These in-their-own-words pieces are told to Patricia Lane and co-edited with input from the interviewee for the purpose of brevity.

Amalie Wilkinson helps youth around the world press decision-makers to make mass destruction of nature a crime. This 21-year-old University of Toronto student co-leads Stop Ecocide International’s Youth for Ecocide Law.

Tell us about your project.

As long as destroying the natural world, on which we all rely on a massive scale, only attracts potential fines without personal accountability, it becomes just a cost of doing business. This mindset affects Earth’s life-support systems and puts our future at risk. Existing treaties, agreements and civil lawsuits have not been able to stop this destruction. Stop Ecocide was founded in 2017 to change the rules.

The International Criminal Court (ICC) tries four crimes:

  • Genocide
  • Crimes Against Humanity
  • War Crimes
  • Crimes of Aggression (recently added)

Stop Ecocide wants to add a fifth: Ecocide.

This would create an arrestable offence, and those responsible for acts or decisions leading to severe environmental harm would face criminal prosecution with enforceable consequences like jail time.
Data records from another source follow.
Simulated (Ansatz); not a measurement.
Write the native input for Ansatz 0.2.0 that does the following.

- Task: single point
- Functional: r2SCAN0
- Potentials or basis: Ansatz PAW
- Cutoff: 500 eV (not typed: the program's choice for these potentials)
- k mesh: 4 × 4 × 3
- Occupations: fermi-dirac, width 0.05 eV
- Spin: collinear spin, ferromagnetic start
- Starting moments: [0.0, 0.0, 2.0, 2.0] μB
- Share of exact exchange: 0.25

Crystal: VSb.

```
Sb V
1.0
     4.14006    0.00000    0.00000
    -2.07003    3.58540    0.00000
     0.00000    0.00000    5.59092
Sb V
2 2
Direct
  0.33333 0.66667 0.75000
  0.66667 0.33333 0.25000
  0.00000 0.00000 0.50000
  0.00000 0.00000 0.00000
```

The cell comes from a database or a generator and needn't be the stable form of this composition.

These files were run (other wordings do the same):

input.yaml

Once 82 countries agree, it becomes enforceable. Currently, there are Stop Ecocide teams and affiliate groups active in almost 50 nations. Many governments have voiced support or strong interest.

Amalie Wilkinson helps youth around the world press decision-makers to make mass destruction of nature a crime with the international group #StopEcocide #pollution #crime

Stop Ecocide organizes people to sign our international petition and let their own decision-makers know it is widely supported.

Vanuatu hopes to propose this change to the International Criminal Court’s Assembly of State Parties within the next few years. We want Canada to agree.

What does your work entail?

My team members in Kenya, Sweden, England, Singapore and elsewhere encourage young people to impress upon their own governments that this is an important part of protecting our future. I also focus on engaging youth in Canada and started the first city-based team in Toronto. We canvass, host tables and attend events, where we explain the concept and invite people to sign letters and petitions and visit their MPs. We have produced a digital tool kit that provides young people with everything they need to spread the word in their communities.

What progress have you made?

In Canada, people are often surprised to learn that mass environmental destruction is not a crime and want to support the idea. It is easy for them to see this supports any environmental issue in which they are already engaged. As a result, members of four different political parties have read our petitions in Parliament.

Around the world, the International Corporate Governance Network, banks and a growing number of B-Corps have endorsed the change. They see ecocide as a shared risk that can be better avoided if individual corporate decision-makers are personally accountable for their decisions. Farmers, foresters and fishers see it as an incentive to protect common resources like soil, air and water. Pope Francis has called for ecocide to become a crime as part of his belief that humans must care for creation. Scientists see it as protecting biodiversity and other environmental values. France, Chile, the European Union and many other countries are aligning their own legal frameworks with the concept.

Amalie Wilkinson speaks at an event during COP15 in Montreal. Photo submitted by Amalie Wilkinson

How did you get involved?

I spent my childhood summers at my grandparents’ cabin in northern Saskatchewan. In 2021, my dad and I were caught in a wildfire while we were on a canoe trip. We had been careful to prepare, but it came suddenly and it was very frightening. That moment made climate change very personal and immediate.

I have struggled with climate anxiety for a long time but felt hopeless. Then, in 2021, as part of an internship with a human rights group, I wrote an analysis of the Stop Ecocide campaign. As I listened to a TED Talk by co-founder Polly Higgins, I realized I felt hopeful and wanted to join. I sent them an email and was able to get involved straight away. About a year later, they asked me to take on the position of Youth for Ecocide Law co-lead.

What do you see if we get this right?

Corporations will think differently about pollution and environmental degradation if their executives have a personal stake in protecting our common future.

What makes it hard?

It isn’t hard. Even if things do not move as fast as I would like in Canada, the campaign is advancing rapidly internationally. In my work, it is gratifying to see people light up when they understand. Politicians are usually very open to the idea. However, there are corporate-controlled forces with a lot of influence inside some political parties who are opposed to the concept. We have a lot of work to do.

What would you like to say to other young people?

I still have quite a lot of climate anxiety. But taking action with this group gets me through. Everyone has something to offer. Perhaps you write poetry or like design or can write a good letter or speak a second language. Find a group that excites you and they will help you discover your superpower.

What about older readers?

This is an interdisciplinary and intergenerational set of problems. We need your experience, your insights and your time. Come join us!